CONSPIRACY TO DEFILE.

1 Every one commits the misdemeanor of conspiracy who agrees with any other person to induce any woman to commit adultery or fornication, or to take any woman from the lawful custody of her parents, in order to marry her to any person without their consent:

(SUBMITTED.) Provided, that an agreement between a man and a woman to commit fornication or adultery, or that the woman shall leave the lawful custody of her parents without their consent, in order to marry the man, is not a conspiracy.

ARTICLE 175.

PREVENTING THE BURIAL OF DEAD BODIES AND DISINTERRING THEM.

2 Every one commits a misdemeanor who prevents the burial of any dead body, or who, without authority, disinters a dead body, even from laudable motives; or

who, having the means, neglects to bury a dead body which he is legally bound to bury, provided that no one is legally bound to incur a debt for such a purpose; or

3 who buries or otherwise disposes of any dead body on which an inquest ought to be taken, without giving notice to a coroner, or who, being under a legal duty to do so, fails to give notice to a coroner that a body on which an inquest ought to be held is lying unburied, before such body has putrified.

1 R. v. Lord Grey, 3 St. Tr. 519; 1 East, P. C. 460; R. v. Mears, 2 Den. 79; R. v. Delaval, 3 Burr. 434. Draft Code, s. 149.

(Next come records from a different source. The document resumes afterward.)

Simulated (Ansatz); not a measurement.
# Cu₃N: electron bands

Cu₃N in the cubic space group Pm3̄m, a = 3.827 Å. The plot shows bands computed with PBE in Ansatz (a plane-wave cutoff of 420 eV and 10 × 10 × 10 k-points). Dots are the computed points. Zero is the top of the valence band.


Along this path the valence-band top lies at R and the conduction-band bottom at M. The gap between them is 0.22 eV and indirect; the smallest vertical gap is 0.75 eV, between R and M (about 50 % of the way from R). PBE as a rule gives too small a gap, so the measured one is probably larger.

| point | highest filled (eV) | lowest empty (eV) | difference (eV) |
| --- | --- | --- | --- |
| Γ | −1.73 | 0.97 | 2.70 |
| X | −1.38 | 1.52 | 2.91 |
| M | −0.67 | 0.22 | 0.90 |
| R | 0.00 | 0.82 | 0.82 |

2 R. v. Vann, 2 Den. 325. A man is bound to bury his child's body, and, I suppose, his wife's. In R. v. Vann Lord Campbell said, "A man is bound, if he has the means, to give his child Christian burial." This can hardly be a duty in the case of persons who are not Christians, but probably “Christian” means only decent. It appears from R. v. Stewart, 12 A. & E. 773, 779, that the person under whose roof another person dies is under a legal duty to carry the corpse, decently covered, to the place of burial if there is no one else who is bound to bury it. Draft Code, s. 158.

31 Russ. Cr. 620 (5th ed.) 7th Rep. C. L. C. pp. 50, 51.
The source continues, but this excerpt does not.